Business Services Industry

Attorneys need good numbers to win - legal advice on real estate negotiations

Real Estate Weekly, July 22, 1992 by Daniel Forbes

In today's real estate environment decisions must be based on real numbers and well documented information. We have all seen many situations where unnecessary legal actions were initiated solely as a result of poor communications and inadequate information. When this happens, both sides are losers. In the litigation arena, having good numbers in advance is not only good business practice, but also serves to minimize litigations and disappointments between law firms and clients.

The attorney's role in troubled real estate negotiations is that of a quarterback. Information and objectives must be clearly defined for the attorney prior to the development and implementation of action strategies such as litigation and bankruptcy. Too often, these options are selected without the benefit of objectively prepared financial analysis and complete disclosure information. In these cases, decisions often do more harm than good, and leave clients surprised and dissatisfied.

The Casebook

In the past, only major accounting firms prepared and presented this information in casebook format. Unfortunately, the fees were often too high for most clients, response time was slow and participating staff members were often unqualified to deal with real estate matters.

As a result, many debtors and creditors attempted to prepare casebook presentations internally without the benefit of industry experts. The results have proven disastrous for all sides: many debtors lost their properties and assets; line credit officers lost their jobs; and attorneys lost clients and became litigation adversaries.

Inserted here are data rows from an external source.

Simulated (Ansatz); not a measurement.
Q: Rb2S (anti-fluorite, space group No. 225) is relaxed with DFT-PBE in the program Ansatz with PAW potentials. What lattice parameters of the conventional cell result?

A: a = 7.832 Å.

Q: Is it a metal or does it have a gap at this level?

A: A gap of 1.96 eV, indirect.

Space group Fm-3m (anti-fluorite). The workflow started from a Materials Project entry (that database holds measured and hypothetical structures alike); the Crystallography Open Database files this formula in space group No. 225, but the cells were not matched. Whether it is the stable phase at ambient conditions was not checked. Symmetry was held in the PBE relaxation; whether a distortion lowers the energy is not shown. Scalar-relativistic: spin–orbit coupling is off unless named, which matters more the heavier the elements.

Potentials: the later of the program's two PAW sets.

The old days of providing boxes of information to the other party have gone the way of the 110 percent leverage. Documents and financial analysis must be organized and presented in a logical format which is easily transmitted to third parties without the benefit of a live presentation. In other words, the casebook presentation must stand on its own.

The Changing

Decision Makers

In today's regulated and micro-managed environment, most decisions are made by multiple parties acting in credit and creditor committees and government regulators. Bankruptcy judges - one of today's most important decision makers - require good information and well documented legal cases from both the financial and legal perspective. Inadequate financial presentations have damaged the best cases by failing to support the financial arguments interwoven into the foundation of the legal arguments.

Case presentations must recognize that most decision makers lack hands-on industry experience, as well as grounding in accounting and finance. Therefore, casebook presentations must be supported by easily understood financial and document exhibits. The old school theory of giving piles of information to creditors who will "figure it out on their own" no longer works. This type of presentation will never reach committee. instead, the creditor will proceed to a default decision to litigate.

Confidence and Credibility:

The Cornerstones

of Successful Negotiations

In 90 percent of litigations, lack of confidence and credibility in the debtor is cited as the fundamental cause of action in lawsuits. When numerous, well documented requests for adequate information fall on deaf ears, creditors have little choice but to pursue the discovery process and the use of receivers.

A number of creditors have recently started using SWAT teams of real estate and accounting experts to assemble existing materials into a creditor's casebook to minimize unnecessary litigation. These experts independently provide the creditor with the information necessary to make an informed decision without assuming the conflict of interest issues inherent to in-house preparation.

In today's environment, debtors have just a single chance to gain the creditor's confidence and credibility. If the first presentation fails to accomplish this task, the lender will never again trust the source. Once a lender loses confidence in the debtor's ability to comply with timetables and requests for information, litigation will commence. There are no second chances. Sloppy and incomplete financial presentations and inadequate disclosure will also lead to litigation, so adequate information will be forthcoming in the discovery process.

Who Is Responsible?

While most responsibility falls upon the debtor, the creditor must do everything possible to evaluate available information, including retaining outside attorneys, accounting and real estate experts. As a result of increasing regulatory and political issues, many creditors use outside experts to assemble and evaluate information and prepare financial exhibits that provide insight into the success or failure of the litigation. Prudent and timely analysis of financial exhibits is a requirement of effective litigation strategy.

Professional Expertise

Depending on the scope of financial exhibits and current negotiation and litigation postures, preliminary evaluations can be completed in less than four to five partner days, without any staff assistance. This method has proven cost-effective for developers, investors and their attorneys, as well as major insurance companies, banks, regulatory agencies and foreign investors.